Reporting correct space usage for TrueNAS samba shares
TrueNAS is a great and mature piece of software. By leveraging the ZFS filesystem and providing access to the data using various protocols along with a simple, easy to use webinterface, it has become the defacto standard for SOHO self built NAS systems. By default the windows shares exposed by samba on TrueNAS will show a correct, but unintuitive space estimate. The issue is that shares, even if they belong to the same pool, will report different volume sizes when mounted on a client.
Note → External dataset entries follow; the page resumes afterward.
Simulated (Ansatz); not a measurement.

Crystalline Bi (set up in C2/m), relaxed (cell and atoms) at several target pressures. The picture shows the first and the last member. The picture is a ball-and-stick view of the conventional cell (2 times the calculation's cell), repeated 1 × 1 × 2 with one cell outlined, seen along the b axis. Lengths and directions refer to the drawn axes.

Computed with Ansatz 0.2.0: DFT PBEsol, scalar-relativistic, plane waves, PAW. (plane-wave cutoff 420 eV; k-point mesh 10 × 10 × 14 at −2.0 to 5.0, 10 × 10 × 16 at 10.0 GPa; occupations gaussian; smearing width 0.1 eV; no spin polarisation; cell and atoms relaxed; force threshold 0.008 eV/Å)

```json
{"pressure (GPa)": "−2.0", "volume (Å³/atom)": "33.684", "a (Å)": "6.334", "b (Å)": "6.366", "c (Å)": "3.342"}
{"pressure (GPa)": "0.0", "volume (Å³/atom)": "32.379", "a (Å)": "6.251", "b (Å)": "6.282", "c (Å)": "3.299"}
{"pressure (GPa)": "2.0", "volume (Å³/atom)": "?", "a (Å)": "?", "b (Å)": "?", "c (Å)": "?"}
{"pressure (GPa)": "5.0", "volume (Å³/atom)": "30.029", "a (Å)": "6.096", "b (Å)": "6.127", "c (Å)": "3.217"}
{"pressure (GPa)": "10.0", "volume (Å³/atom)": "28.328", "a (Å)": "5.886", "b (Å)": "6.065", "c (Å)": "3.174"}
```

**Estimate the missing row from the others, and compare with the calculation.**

This is because in ZFS the pool which holds all data is usually split into multiple filesystems and ZFS behaves a bit different to normal filesystems when it comes to calculating the free space. ZFS does not directly expose the total size of a filesystem, instead it provides the size used by every object inside the specified filesystem as well as the remaining free storage, which is, unless quotas are applied, the same for all filesystems on a single pool. When samba asks the filesystem for a usage report it calculates the total volume size by adding up those numbers and reports it back to the client. The benefit of this approach is that an empty volume will always show as empty on the client which makes the reporting more accurate. The downside however is that volumes will shrink in size for no apparent reason when data is added to other filesystems on the same pool. Usually the expected behaviour is for all shares on the same pool to share the same usage and total size and for the total size to stay the same, unless the pool configuration is changed. Digging through the configuration manual for samba I stumbled across the dfree command option. This option can be used to replace the internal routine for calculating the total disk space with an external command. The program is invoked with a path inside the filesystem being queried and should output two integers which represent the total disk space and the remaining free disk space for the given path in blocks. The default block size is 1024, however the script can optionally return the used block size as a third return. A quick test showed that the option works on TrueNAS and directly changes the values returned to a client.
In order to use this for reporting the values we need a program that gets the name of the pool used for the passed directory, reads its used and available values, converts both into blocks and echos them to the console. I opted to write a short shell script for the task and ended up with the following.
#!/bin/sh
ZFS=/usr/local/sbin/zfs
CUR_PATH=`realpath $1`
POOL=`$ZFS get -o name -Hp used $CUR_PATH | sed 's|/.*||'`
let USED=`$ZFS get -o value -Hp used $POOL` / 1024 > /dev/null
let AVAIL=`$ZFS get -o value -Hp available $POOL` / 1024 > /dev/null
let TOTAL = $USED + $AVAIL > /dev/null
echo $TOTAL $AVAIL 1024
The script first issues a zfs command to get the name of the filesystem at the samba provided path, strips away everything after the first slash, giving it the pool name. This is needed because filesystems can be mounted at any path, which means we can't parse the provided path. Once it knows the pool, it queries zfs again for the pools used and available values, which are returned by zfs in bytes, divides both by the blocksize and calculates the total pool size by adding both up. Note that unlike the values returned in zpool list, these do not include parity data, which is usually not wanted. As a last step the total, available and blocks size is returned to samba. Because the TrueNAS zfs command is not part of the PATH passed by samba I had to specify the full path to it. Now we need to copy the script to our TrueNAS instance and mark it as executable. The path doesn't really matter as long as it can contain executable files, I choose /usr/local/bin/dfree.
chmod +x /usr/local/bin/dfree
In order to enable the script open your TrueNAS web ui, navigate to Services/SMB, toggle the advanced mode on and add the following code to the Auxiliary Parameters section. I also added the dfree cache time option, which enables caching of the returned values to prevent spawing tons of processes if the size is queried by a lot of clients.
dfree command = /usr/local/bin/dfree
dfree cache time = 60
Save the changes and restart the samba server. Once you open a client you should see all shares report the same used and total size of their underlying pools, regardless of the content inside them.
Because we dynamically detect the parent pool, this even works correctly if the shares are on different pools, as is the case in this example.